A presently preferred embodiment of a four-roll yarn feed module is shown in FIGS. 6-9, wherein in FIG. 6A a servo motor 438 is received on one side of a mounting plate 435 and on the opposite side a driven sprocket 439 interfaces with preferably two of the four yarn feed drive rolls 436,437,446,447 on their teethed peripheries 440 that are preferably recessed into the surface of mounting plate 435. Yarn feed bolts 445 are utilized to rotatably secure yarn feed rolls 436,437,446,447 to the mounting plate 435 and serve as parallel axes of rotation for said rolls. Each of the yarn feed rolls 436,437,446,447 has a yarn feed surface 441 that may have differing gripping and durability characteristics as desired. The diameter of the yarn feed surface portions of the rolls is less than 1.5 inches and preferably closer to about one inch. This allows for compact construction and relatively low rotational mass to be controlled. If connected, the axes of rotation of the four yarn feed rolls generally correspond to vertices of a rectangle with roll 436 in the top left, roll 437 in the top right, roll 446 in the bottom left, and roll 447 in the bottom right. FIG. 6B provides a side plan view of an assembled yarn feed module from the side with protruding yarn feed rolls.

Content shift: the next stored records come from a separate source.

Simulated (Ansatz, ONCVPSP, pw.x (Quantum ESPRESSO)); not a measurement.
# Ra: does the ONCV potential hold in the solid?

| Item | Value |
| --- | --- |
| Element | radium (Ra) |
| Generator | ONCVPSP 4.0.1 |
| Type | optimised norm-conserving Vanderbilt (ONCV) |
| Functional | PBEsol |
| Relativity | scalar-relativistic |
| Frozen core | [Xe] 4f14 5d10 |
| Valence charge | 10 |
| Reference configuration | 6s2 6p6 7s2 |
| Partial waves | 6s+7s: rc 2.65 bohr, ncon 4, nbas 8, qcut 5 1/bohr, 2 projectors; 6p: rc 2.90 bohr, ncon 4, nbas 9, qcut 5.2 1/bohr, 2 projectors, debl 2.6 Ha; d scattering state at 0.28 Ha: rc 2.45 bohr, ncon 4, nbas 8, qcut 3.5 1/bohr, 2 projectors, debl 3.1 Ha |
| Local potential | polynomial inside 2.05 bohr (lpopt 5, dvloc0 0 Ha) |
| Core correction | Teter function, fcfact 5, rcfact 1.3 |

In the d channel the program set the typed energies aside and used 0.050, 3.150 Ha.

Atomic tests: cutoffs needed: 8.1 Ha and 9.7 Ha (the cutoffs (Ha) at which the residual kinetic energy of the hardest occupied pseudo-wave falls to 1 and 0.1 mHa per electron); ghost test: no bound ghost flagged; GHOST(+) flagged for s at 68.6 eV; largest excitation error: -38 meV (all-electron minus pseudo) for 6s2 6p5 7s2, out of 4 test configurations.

The yarns 416 may be threaded about yarn feed rolls 436,437,446,447 in a variety of ways as shown in FIG. 7. For instance, at the topmost yarn feed module designated A yarn proceeds around the top of yarn feed surface 441 of first yarn feed roll 436 and then rearward and around the bottom yarn feed surfaces 441 of lower yarn feed rolls 446,447 and thence upward and slightly rearward to go around and over the yarn feed surface 441 of yarn feed roll 437 and down to yarn guide 450 typically of ceramic construction. The amount of wrap on this yarn thread configuration is approximately 180° on roll 436, approximately 150° on roll 446, approximately 150° on roll 447 and approximately 270° on roll 437. This in aggregate compromises approximately 750° (25/6^ths π).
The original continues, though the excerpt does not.